Ethical kosher guidelines issued


NEW YORK (JTA) – The Conservative movement released a policy statement and guidelines for its much-anticipated ethical kashrut certification, outlining the social justice standards companies are expected to meet if their foodstuffs are to qualify for the designation.

According to the document released Thursday, products will be evaluated in five main areas – employees’ wages and benefits, employee health and safety, product development, corporate transparency and environmental impact – and assessed in part on the basis of information from third-party sources.

Essential to acquiring the Hekhsher Tzedek certification is a company’s willingness to engage with the movement’s leadership. Hekhsher Tzedek is a joint initiative of the United Synagogue for Conservative Judaism and the Rabbinical Assembly.

“Transparency and a willingness to enter into dialogue with the United Synagogue for Conservative Judaism, the Rabbinical Assembly and their partners will therefore be essential for a company’s products to qualify for the Hekhsher Tzedek,” the statement says.

The new guidelines are seen as an important step forward for the initiative, which represents the first effort to brand kosher foods as ethically produced on the basis of criteria separate from the ritual aspects of food production.

It also marks the most significant attempt by Conservative rabbis to influence the national kosher food market, an area traditionally dominated by the Orthodox.

“We believe that we have now demonstrated that it is indeed possible to have verifiable standards in these areas that will allow us to demonstrate that as an enhancement to ritual certification of kosher food, you can ensure that kosher observance is mindful and sensitive to God’s creation,” said Rabbi Morris Allen, the founder and director of Hekhsher Tzedek.

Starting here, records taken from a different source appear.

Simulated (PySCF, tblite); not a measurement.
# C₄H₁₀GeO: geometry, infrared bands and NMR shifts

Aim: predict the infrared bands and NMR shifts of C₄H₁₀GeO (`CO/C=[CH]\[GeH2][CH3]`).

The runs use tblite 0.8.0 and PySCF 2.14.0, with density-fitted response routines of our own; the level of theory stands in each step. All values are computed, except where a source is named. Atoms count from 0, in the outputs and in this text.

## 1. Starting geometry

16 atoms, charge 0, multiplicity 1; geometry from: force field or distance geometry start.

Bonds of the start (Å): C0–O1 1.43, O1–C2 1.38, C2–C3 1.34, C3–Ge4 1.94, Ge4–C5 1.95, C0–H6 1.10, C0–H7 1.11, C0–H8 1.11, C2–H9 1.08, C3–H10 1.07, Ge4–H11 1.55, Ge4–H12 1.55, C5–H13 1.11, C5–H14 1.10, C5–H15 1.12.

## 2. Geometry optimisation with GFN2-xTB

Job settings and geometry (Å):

Rabbi Michael Siegel, who co-chairs the nine-member commission overseeing the project, told JTA he expects to see the Hekhsher Tzedek label on food products by Jan. 1, 2009.

Though he wouldn’t name names, Siegel said the commission already is in talks with several companies who have been receptive to the idea, including a bakery, a ready-made salad producer and a kosher meat purveyor, all of whom would be required to pay a fee for the certification. Two of the companies are nationally known, Siegel said.

In the coming weeks, Heksher Tzedek plans to release a marketing plan and a rabbinic paper on ethical concerns within kashrut by Rabbi Avram Reisner, a commission member.

Some in the kosher world have met the initiative with skepticism, even hostility. These skeptics question what they see as the expansion of the concept of kosher, which traditionally has focused more narrowly on ritual and dietary concerns.

Rabbi Avrom Pollak, the president of Star-K, a kosher certifier that works with more than 1,500 manufacturers, told JTA he is all in favor of treating workers ethically, but expressed doubt that companies would find it in their financial interest to pay for Hekhsher Tzedek.

“What does somehow trouble me a little is the fact that they are devoting all their efforts to kosher food companies,” Pollak said. “I think it should be a much broader effort. All the services that we use and buy should also be subject to the same scrutiny.”

Allen conceived of the idea of Hekhsher Tzedek in 2006, the same year that an expose in the Forward detailed allegations of worker mistreatment at Agriprocessors, which runs the nation’s largest kosher meat plant in Postville, Iowa.

The initiative received a boost in May when federal agents raided the Postville plant, arresting nearly 400 illegal workers and prompting another round of allegations against the company. Agriprocessors has denied any wrongdoing.

The Postville raid thrust issues of worker treatment in the production of kosher food to the forefront of a national debate over the parameters of kosher certification. Allen said he envisions a day when consumers will look at the Hekhsher Tzedek label before purchasing food the same way some now look for a kosher label.

“I see the kinds of responses that we’re getting now from people across the country, letters that come in, e-mails that come in,” Allen said.

“I do believe that people are eager because I think that we have always believed that in the observance of kashrut, our actions are such that is at the core an act of sanctification. And we want to make sure as Jews that act of sanctification is not just a ritual act.”